Previously we looked at the transistor modes during inverter operation, when input is at VSS. Now lets look at the transistor modes when input is rising and is in the range Vth to VDD – Vth.
Figure 1. Transistor modes in inverters.
We can see that for nmos gate voltage is higher than Vth and source being at VSS, the Vgs for nmos is greater than Vth and inversion channel is formed at gate to source junction. How about gate to drain junction. Again it will depend on what the initial voltage is at node ‘out’. If node ‘out’ voltage is such that Vgd is higher than Vth, the inversion channel extends to gate to drain junction for nmos and nmos is in linear region. But if node at ‘out’ is equal or greater than input/gate voltage for nmos the Vgd is going to be less than Vth or in other words Vds is going to be greater than Vgs – Vth and the gate to drain junction is going to be in cut-off, with pinched off channel and hence nmos in saturation.
When input is rising for an inverter, most likely the node ‘out’ is going to close to VDD to begin with and node ‘out’ will be discharged through nmos, hence to begin with the nmos is going to be in saturation and then it’ll flip to linear region as discharge of ‘out’ continues.
Lets look at the pmos now. Given that Vin is less than VDD – Vth, pmos gate to source junction has inversion channel formed. Again gate to drain for pmos will depend and if node ‘out’ is close to VDD, the gate to drain junction will also have inversion channel formed, which means pmos is going to start out in active region (assuming ‘out’ to be at VDD to begin with) and very soon ‘out’ will match with Vin and fall below Vin, which means gate to drain junction will be cut-off and pmos will flip to saturation.
Keep in mind well that nmos being in active or saturation all along is the reason, current will continue to fall through the nmos and node ‘out’ will discharge. But we also noticed that pmos is also conducting all along, which mean there could be current contention at node ‘out’ and depending upon which one is the stronger source and sink of current, will decide how fast node ‘out’ discharges.

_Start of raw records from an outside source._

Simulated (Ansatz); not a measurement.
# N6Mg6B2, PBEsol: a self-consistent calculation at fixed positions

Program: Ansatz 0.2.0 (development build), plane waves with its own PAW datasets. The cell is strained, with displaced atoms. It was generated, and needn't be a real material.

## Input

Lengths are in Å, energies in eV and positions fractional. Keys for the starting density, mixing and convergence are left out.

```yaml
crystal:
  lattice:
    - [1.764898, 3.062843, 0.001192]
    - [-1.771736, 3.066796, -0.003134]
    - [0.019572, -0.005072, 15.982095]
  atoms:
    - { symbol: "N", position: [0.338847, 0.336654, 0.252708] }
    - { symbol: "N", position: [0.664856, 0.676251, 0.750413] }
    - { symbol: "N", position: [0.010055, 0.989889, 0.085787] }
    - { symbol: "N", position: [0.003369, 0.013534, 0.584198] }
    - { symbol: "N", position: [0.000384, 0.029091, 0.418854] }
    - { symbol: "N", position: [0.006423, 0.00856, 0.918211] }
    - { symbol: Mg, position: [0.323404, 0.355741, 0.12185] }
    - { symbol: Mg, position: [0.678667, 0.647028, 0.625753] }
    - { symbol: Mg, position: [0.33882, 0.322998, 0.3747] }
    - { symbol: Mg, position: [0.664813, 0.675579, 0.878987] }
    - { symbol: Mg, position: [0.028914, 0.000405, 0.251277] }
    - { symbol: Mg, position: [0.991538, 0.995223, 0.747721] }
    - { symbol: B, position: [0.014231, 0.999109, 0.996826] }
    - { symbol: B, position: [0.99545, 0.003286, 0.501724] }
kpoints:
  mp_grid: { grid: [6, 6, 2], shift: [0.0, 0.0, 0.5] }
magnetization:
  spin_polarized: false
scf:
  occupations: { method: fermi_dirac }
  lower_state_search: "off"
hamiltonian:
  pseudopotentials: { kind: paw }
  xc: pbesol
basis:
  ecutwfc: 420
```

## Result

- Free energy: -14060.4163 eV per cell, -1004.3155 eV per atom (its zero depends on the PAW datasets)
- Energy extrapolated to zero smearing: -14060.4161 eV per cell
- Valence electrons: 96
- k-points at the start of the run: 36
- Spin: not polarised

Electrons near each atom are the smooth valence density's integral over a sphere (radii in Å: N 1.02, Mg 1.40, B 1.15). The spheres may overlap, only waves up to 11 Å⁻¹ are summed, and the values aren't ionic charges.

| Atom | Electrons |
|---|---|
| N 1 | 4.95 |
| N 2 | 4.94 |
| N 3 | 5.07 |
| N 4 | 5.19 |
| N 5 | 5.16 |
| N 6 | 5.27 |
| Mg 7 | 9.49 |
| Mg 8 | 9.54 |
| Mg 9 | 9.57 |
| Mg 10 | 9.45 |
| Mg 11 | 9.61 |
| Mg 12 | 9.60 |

Another thing to notice is that for this range of input voltage Vin, both transistors are on. When pmos or nmos is on, it provides very low resistive path. We have a very low resistive path from VDD to VSS !! What does it mean ? It means a large current would from from VDD to VSS, which is also called crowbar current or rush-through current. Such current could be very damaging to circuit and causes excessive power dissipation.
This is the reason, we want inverter to be in this range for least amount of time possible. Given the finite rise time of input signals it is inevitable to avoid this region, but one should take care to minimize this region. What can you do to minimize the time inverter stays in the region where input voltage of inverter is within the range Vth to VDD – Vth ??
-SR